Posted by flashbuzzer in Arts, History.
Tags: , , , ,

I recently visited the Isabella Stewart Gardner Museum in Boston. This museum showcases the eclectic art collection of Isabella Stewart Gardner.

Here are five nuggets that I gleaned from my time at the museum.

1. John Singer Sargent was particularly noted for his society portraits; he produced two portraits of Isabella Stewart Gardner, one of which was painted soon after she had suffered a debilitating stroke – she would be dead within two years of that tragic incident. The other was more controversial as it painted her in an iconic – even somewhat religious – light and was initially hidden from public view. Yet Sargent enjoyed painting nature scenes where he could experiment with perspective and brushstrokes; one of his notable works in this genre is Yoho Falls.

2. Rembrandt van Rijn was particularly noted for his self-portraits, as he produced over eighty of them. He enjoyed experimenting with colors, perspectives and shading in producing that series of works. In one of his earliest efforts, he presented himself in a rather confident manner – this was probably intended to attract the attention of prospective patrons. The feathered hat and gold chain that he wore for this work accentuated its dignified atmosphere.

3. In Sandro Botticelli’s Virgin and Child with an Angel, the wheat and grapes are probably meant to foreshadow the Eucharist, which was instituted by Christ at the Last Supper to serve as a reminder of His sacrifice for the sins of mankind. This painting shows Mary carefully picking some of the wheat, which may have been designed to show that she understood its significance. Interestingly, the infant Christ is holding up his right hand as if He were in a teaching position.

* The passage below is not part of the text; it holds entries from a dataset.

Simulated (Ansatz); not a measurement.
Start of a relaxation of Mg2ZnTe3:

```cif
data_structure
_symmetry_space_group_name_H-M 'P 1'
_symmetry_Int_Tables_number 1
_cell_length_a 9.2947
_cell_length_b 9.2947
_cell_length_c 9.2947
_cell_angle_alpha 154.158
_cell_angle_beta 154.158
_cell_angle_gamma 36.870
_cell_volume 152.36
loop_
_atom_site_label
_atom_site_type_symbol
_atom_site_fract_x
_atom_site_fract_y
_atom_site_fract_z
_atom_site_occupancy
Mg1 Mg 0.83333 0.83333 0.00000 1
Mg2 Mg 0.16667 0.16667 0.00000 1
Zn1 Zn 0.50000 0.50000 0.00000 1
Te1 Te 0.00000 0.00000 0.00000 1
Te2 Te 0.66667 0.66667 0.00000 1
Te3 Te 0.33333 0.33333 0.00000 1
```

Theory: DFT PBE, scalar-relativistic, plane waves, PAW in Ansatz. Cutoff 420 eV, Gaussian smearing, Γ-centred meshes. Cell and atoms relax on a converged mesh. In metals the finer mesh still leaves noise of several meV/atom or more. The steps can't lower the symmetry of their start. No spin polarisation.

4. St. Martin of Tours is most noted for the following – possibly fictional – account. One day, while wearing his military cloak, he met a shivering beggar. He quickly cut his cloak in half and gave one half to the beggar. That evening, he had a vision where Christ appeared, wearing the half-cloak that he had given to the beggar. Christ then blessed him, triggering the series of events that led to his becoming the bishop of Tours.

5. The legend of Lucretia begins with her being raped by the son of Lucius Tarquinius Superbus, who was the king of Rome. Due to her chastity and overwhelming shame, she committed suicide after this abominable act. Her death shocked the people of Rome, and Lucius Junius Brutus seized this opportunity to rally opposition to the king; after overthrowing the monarchy he established the Roman Republic.

The museum contained many interesting pieces of art, including The Rape of Europa by Titian, Portrait of Thomas Howard, 2nd Earl of Arundel by Peter Paul Rubens and El Jaleo by John Singer Sargent. I also enjoyed contemplating Gardner’s experimentation with lighting, furniture placement, and juxtaposition of art forms from diverse genres.

I don’t have any quibbles at this time.

Overall I enjoyed my time at the museum, and I would definitely recommend it to art connoisseurs and fans of history.